In India, where Muslim women are often married at a young age and become wholly dependent on their husbands, it was frightening to learn how simple it was for their husbands to get a divorce:
All that’s required for a Muslim man in India to end a marriage is to declare, talaq, which means divorce in Arabic. Pronounced three times, it’s irrevocable. Many Islamic countries have banned the practice.
Say the magic word and the bond is broken. What’s worse is that women rarely got the financial support they needed following a divorce. Only 5 percent of women divorced through this method received any form of child support.
And in case you were wondering, this only worked in one direction. It’s not like women could say talaq three times and end the marriage, even if they were physically or emotionally abused at home. To end a marriage, they had to consult a cleric first, and who knew if anything would come of that.
It was just another example of religion making an already difficult issue even worse.
That’s why a number of organizations were pressing India’s Supreme Court to abolish the practice. They said it was unfair to women and not even based on anything the Qur’an said, meaning this wasn’t a “religious freedom” issue.
“The original version of the Quran … insists on gender equality. And that is precisely what is missing in India,” [Islamic law expert Tahir Mahmood] says. He says many of the country’s politicians are careful not to offend powerful clerics within India’s sizable Muslim community. Such politicians are interested “in votes” not “in social change,” Mahmood says. “The only hope is the judiciary.”
Some of the women who have petitioned the courts to abolish instant divorce say aligning it with the Quran would end the exploitation. Others, like thrice-deserted Seema Parveen, would like divorce placed before the civil courts, removed from religion altogether.

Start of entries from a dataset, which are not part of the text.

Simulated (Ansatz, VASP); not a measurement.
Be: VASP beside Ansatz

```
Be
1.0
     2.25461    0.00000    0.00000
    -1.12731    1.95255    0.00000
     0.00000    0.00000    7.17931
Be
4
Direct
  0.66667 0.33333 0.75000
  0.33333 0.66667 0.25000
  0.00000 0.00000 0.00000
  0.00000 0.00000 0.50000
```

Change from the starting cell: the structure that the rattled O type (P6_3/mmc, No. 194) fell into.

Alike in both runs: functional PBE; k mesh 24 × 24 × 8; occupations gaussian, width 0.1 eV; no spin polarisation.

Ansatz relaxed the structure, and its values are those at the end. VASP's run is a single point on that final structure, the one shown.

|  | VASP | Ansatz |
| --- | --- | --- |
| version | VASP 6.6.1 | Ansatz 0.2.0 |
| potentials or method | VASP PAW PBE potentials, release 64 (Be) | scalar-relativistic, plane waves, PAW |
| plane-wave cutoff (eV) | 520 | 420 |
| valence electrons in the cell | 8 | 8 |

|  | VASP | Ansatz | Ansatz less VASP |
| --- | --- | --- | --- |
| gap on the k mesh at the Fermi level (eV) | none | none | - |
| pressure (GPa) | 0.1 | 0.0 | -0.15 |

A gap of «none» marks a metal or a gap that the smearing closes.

That pressure appears to have had an effect. By a 3-2 vote today, India’s Supreme Court declared Islamic insta-divorces unconstitutional.
Three of the five Supreme Court judges called the controversial practice “un-Islamic, arbitrary and unconstitutional”. One of the judges, Justice Kurien Joseph, said the practice was not an essential part of Islam and enjoyed no protection.
The judges also said it was “manifestly arbitrary” to allow a man to “break down (a) marriage whimsically and capriciously”.
Prime Minister Narendra Modi was among those celebrating the ruling:
Judgment of the Hon'ble SC on Triple Talaq is historic. It grants equality to Muslim women and is a powerful measure for women empowerment.
— Narendra Modi (@narendramodi) August 22, 2017
Divorces must now go through the (secular) court system, which currently entitles a woman to up to a third of her husband’s salary for alimony and child support if they split up.
The critics of the ruling are upset that the government has issued a ruling concerning religious law — how dare they?! — but the “Triple Talaq” had consequences in the real world, not just a religious bubble, so it was fair game for the Supreme Court.
And after today, women will have a little more power in a country where sexism often runs rampant.
(Image via Shutterstock. Thanks to Saee for the link. Large portions of this article were published earlier)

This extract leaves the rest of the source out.